Gloucester Museum Dinosaur Exhibition

It's about time that Dinosaurs made it to Gloucester's City Museum which is located just off of the main shopping high street in Gloucester. As for as long as I can remember Gloucester Museum has never done a proper job museum exhibition on dinosaurs, which personally I think is a crying shame so this has been a long awaited exhibition!
First of all it’s a PAID exhibition, which I don’t mind, but you might find it to be a bit pricey for a large family, but you get free entrance into the other Gloucester Folk Museum with it so that’s a bonus, I think. The exhibition is split in to two parts, the first half of the exhibition space is takes you through through a mini ramble through the Mesozoic. Here you'll see dinosaurs like Triceratops, Stegosaurus, Velociraptor and very terrifying Pteranodon set in their surroundings. Unfortunately I can’t see much value in this part of the exhibition except for the occasional Jurassic selfie as they have even misspelt the sign for Deinonychus!

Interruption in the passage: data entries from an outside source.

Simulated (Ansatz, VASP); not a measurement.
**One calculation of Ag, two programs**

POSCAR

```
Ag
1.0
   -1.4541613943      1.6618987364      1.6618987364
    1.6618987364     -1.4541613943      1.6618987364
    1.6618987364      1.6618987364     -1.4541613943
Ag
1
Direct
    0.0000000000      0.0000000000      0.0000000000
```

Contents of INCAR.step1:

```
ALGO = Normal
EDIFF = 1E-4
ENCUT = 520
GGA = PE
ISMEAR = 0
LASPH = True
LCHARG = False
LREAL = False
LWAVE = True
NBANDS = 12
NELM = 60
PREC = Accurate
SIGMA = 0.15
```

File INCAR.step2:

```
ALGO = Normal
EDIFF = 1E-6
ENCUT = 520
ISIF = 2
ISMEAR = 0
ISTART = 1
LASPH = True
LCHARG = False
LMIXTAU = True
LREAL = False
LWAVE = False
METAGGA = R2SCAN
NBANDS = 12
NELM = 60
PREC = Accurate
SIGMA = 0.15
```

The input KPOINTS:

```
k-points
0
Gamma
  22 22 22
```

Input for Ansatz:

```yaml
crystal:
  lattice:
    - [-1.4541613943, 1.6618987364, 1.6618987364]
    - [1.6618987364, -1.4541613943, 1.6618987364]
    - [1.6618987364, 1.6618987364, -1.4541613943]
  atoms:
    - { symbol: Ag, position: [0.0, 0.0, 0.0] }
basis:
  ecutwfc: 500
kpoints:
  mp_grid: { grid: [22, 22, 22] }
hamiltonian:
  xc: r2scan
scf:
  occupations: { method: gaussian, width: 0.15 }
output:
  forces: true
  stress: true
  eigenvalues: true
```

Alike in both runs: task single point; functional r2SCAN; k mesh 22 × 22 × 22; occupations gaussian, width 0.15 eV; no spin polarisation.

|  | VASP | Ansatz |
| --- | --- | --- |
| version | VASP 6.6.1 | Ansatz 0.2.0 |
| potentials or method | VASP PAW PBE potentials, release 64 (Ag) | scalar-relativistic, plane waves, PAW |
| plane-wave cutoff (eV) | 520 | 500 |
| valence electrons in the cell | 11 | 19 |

The second half of the exhibition is much more interesting and here you will find something a little bit more akin to what you come across in a museum, old style glass cabinets rammed with fossils that probably haven't seen the light of day for years. Accompanying these relics are some of the oldest palaeontological models I have ever seen on display, guaranteed these have also been dug out of the collections from many decades ago, perhaps they were from a time when the museum was free and used to get regular visitors. Personally I love these old models as they tell a time of when people used to think of dinosaurs as slow lumbering reptiles.

The 'fossils in display cabinets' half of the exhibition is the most interesting as I can see the curator has gone to great lengths to dig out some of Gloucestershire's most famous and most interesting fossil finds. Some of the displays are fantastically splayed out and I was particularly taken back by the lovely show of old geological monographs that celebrate the 175th birthday of the word Dinosaur being coined by Richard Owen. (I’m not sure how the collections conservator would react to how all these books are piled up!)
Most of the signs are fun, informative and interesting. Except the first sign you come across is a little bit confusing (see picture, see if you can make sense of this?). The ‘what makes a dinosaur’ is too big, too complicated for anyone to understand and has clearly been copied from a Wikipedia page, a huge sign that whoever wrote this had NO IDEA and couldn’t even be bothered to consult anyone or google it. Its target market is everyone which has mixed and distorted their message in quite a few places as there is just too much writing in the display cabinets, the signs are too high for children to read and there is a HUGE lack of palaeo art and illustration considering it’s aimed at families.
At least the gift shop is well stocked with dinosaur and fossily things I hear you say! Well, there’s not a lot here I would consider breaking my purse open for. It’s the same old boring museum gift shop stuff, even though I will literally buy most things with a dinosaur on it! There are nowhere near enough dinosaur books, I think I saw 2, and OK I wouldn’t mind a dinosaur tail but not at that price!

Overall I think that Gloucester Museum has done an OK job considering the trouble that they are going through with the council, budget and staff cuts. Even though they have put together this exhibition with minimal funding and little to no knowledge of the subject I think the staff who are meant to be ‘experts’ in creating museum displays could have done more to add a hands on or touching aspect to the exhibition and a little bit of artwork here and there wouldn’t have done any harm considering their primary target audience are families. Generally families will enjoy this small dinosaur exhibition in Gloucester but palaeo fanatics might not find anything of interest here sadly.
Gloucester Museum has really shown its (old) age, lack of funding and enthusiasm for this topic as this is a great dinosaur exhibition if you’re in the 1990’s. They even had BBC's Walking with Dinosaurs playing in the background which came out in 1999, 18 years ago! In fact the only modern bit of this exhibition is the awfully rendered digital dinosaur art.
This demonstrates how much county museums are suffering from council cuts and in little county museums like Gloucester’s you can really see how places like this are going downhill fast through lack of funding. I love a dinosaur exhibition and how they can promote palaeontology to younger generations and I hate to say it like this but this is an example of HOW NOT to do a dinosaur exhibition. Dinosaurs as a topic is too broad and they might have done better to focus on their collection and representing it honestly. Perhaps they shouldn’t have spent so much money on this ‘one hit wonder’ and reinvested it into the museum and making it a little bit more relevant within the Gloucester City community. It is slightly disappointing because if these cuts didn't come at the time they did this would have had the potential to be a good exhibition celebrating Gloucester’s dinosaurs.